Re: Netscape 4.5 and HTTP/1.1 Accept-Encoding

On Tue, 3 Nov 1998, Dave Kristol wrote:

> David W. Morris wrote:
> > 
> > On Tue, 3 Nov 1998, John Franks wrote:
> > 
> > > On Tue, 3 Nov 1998, Dave Kristol wrote:
> > >
> > > I  think gzip and compress are different encodings.  The fact that
> > > a program called "gzip" understands both is not relevant.
> 
> [N.B.  I never received John Franks's message, either directly, or via
> the mailing list.]
> 

> Yup, folks, I really did know they are different encodings.  My point
> was that perhaps NS 4.5 was able to decode both "gzip" and "compress"
> encodings because the gzip *program* can decode both.  Just a hunch,
> although I was told privately that NS 4.5 probably cannot decode
> "compress".
> 

I just tested and Netscape 4.5 for Unix seems to handle gzip and
compress just fine.  Here a file xxx.ps.Z was requested (presumably
with Accept-Encoding only containing gzip) and a compressed 
ps document was returned with Content-Encoding x-compress and 
Content-type application/postscript.  NS properly uncompressed it
and handed it off to the postscript viewer.

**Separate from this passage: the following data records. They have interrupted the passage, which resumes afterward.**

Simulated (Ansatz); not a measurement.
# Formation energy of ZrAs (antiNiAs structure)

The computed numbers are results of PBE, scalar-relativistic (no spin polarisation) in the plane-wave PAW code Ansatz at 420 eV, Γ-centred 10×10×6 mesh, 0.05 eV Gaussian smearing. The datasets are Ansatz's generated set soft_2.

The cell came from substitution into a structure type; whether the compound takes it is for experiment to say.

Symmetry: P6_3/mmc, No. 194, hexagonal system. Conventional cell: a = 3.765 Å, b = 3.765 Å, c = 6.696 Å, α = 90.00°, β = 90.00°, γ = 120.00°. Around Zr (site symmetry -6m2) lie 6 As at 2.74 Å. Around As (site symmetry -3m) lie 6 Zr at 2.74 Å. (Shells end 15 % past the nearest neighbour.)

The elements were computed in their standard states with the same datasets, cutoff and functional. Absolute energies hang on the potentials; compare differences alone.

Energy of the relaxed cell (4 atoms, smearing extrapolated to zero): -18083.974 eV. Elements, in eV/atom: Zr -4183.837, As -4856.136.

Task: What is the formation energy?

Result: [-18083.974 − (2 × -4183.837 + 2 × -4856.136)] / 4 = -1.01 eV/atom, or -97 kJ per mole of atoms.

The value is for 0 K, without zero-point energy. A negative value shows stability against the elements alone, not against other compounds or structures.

> I think Koen's remarks were most appropriate about not sending 406 in
> the absence of negotiation.  However, I don't agree with the idea of
> sending Content-type: application/x-compress, except in a nice
> theoretical world.  Browsers that don't send Accept-Encoding work quite
> nicely with my server (assuming they understand x-compress).  So I'm
> more inclined just to ignore Accept-Encoding.

I think I agree with this.  It is current practice in HTTP/1.0 so it
should continue there, at least.  But I think Dave may be right and 
this is good behavior in 1.1.  Any disagreement?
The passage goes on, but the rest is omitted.